PD-SOVNet: A Physics-Driven Second-Order Vibration Operator Network for Estimating Wheel Polygonal Roughness from Axle-Box Vibrations

TL;DR

PD-SOVNet is a physics-guided neural network that estimates wheel roughness spectra from axle vibrations, improving stability and accuracy in rail-vehicle condition monitoring.

Contribution

The paper introduces PD-SOVNet, a novel gray-box framework combining physical priors with data-driven methods for continuous roughness spectrum estimation.

Findings

Achieves competitive accuracy on real-world datasets.

Demonstrates stability across different wheels and conditions.
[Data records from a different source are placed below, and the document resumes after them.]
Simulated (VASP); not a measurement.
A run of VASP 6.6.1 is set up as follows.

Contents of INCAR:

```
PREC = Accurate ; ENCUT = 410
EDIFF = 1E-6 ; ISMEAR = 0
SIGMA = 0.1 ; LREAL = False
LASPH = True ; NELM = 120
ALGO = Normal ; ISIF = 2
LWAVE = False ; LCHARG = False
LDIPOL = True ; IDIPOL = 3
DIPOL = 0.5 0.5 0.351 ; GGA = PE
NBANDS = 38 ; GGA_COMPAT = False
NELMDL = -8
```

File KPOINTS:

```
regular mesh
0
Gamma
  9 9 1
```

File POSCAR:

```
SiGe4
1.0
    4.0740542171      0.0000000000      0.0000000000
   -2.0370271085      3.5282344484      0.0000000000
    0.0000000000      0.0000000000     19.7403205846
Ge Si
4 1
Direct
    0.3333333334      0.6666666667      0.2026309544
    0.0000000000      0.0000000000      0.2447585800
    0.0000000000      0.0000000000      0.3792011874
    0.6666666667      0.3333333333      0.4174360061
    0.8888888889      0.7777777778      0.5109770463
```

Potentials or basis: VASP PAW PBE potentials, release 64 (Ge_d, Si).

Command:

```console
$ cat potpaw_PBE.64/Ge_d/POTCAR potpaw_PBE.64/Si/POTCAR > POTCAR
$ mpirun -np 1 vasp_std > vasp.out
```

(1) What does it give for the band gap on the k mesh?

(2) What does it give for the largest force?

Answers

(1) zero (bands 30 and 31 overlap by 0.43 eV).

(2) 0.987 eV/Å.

Mamba temporal branch mitigates performance loss under noise.

Abstract

Quantitative estimation of wheel polygonal roughness from axle-box vibration signals is a challenging yet practically relevant problem for rail-vehicle condition monitoring. Existing studies have largely focused on detection, identification, or severity classification, while continuous regression of multi-order roughness spectra remains less explored, especially under real operational data and unseen-wheel conditions. To address this problem, this paper presents PD-SOVNet, a physics-guided gray-box framework that combines shared second-order vibration kernels, a $4\times4$ MIMO coupling module, an adaptive physical correction branch, and a Mamba-based temporal branch for estimating the 1st--40th-order wheel roughness spectrum from axle-box vibrations. The proposed design embeds modal-response priors into the model while retaining data-driven flexibility for sample-dependent correction and residual temporal dynamics. Experiments on three real-world datasets, including operational data and real fault data, show that the proposed method provides competitive prediction accuracy and relatively stable cross-wheel performance under the current data protocol, with its most noticeable advantage observed on the more challenging Dataset III. Noise injection experiments further indicate that the Mamba temporal branch helps mitigate performance degradation under perturbed inputs. These results suggest that structured physical priors can be beneficial for stabilizing roughness regression in practical rail-vehicle monitoring scenarios, although further validation under broader operating conditions and stricter comparison protocols is still needed.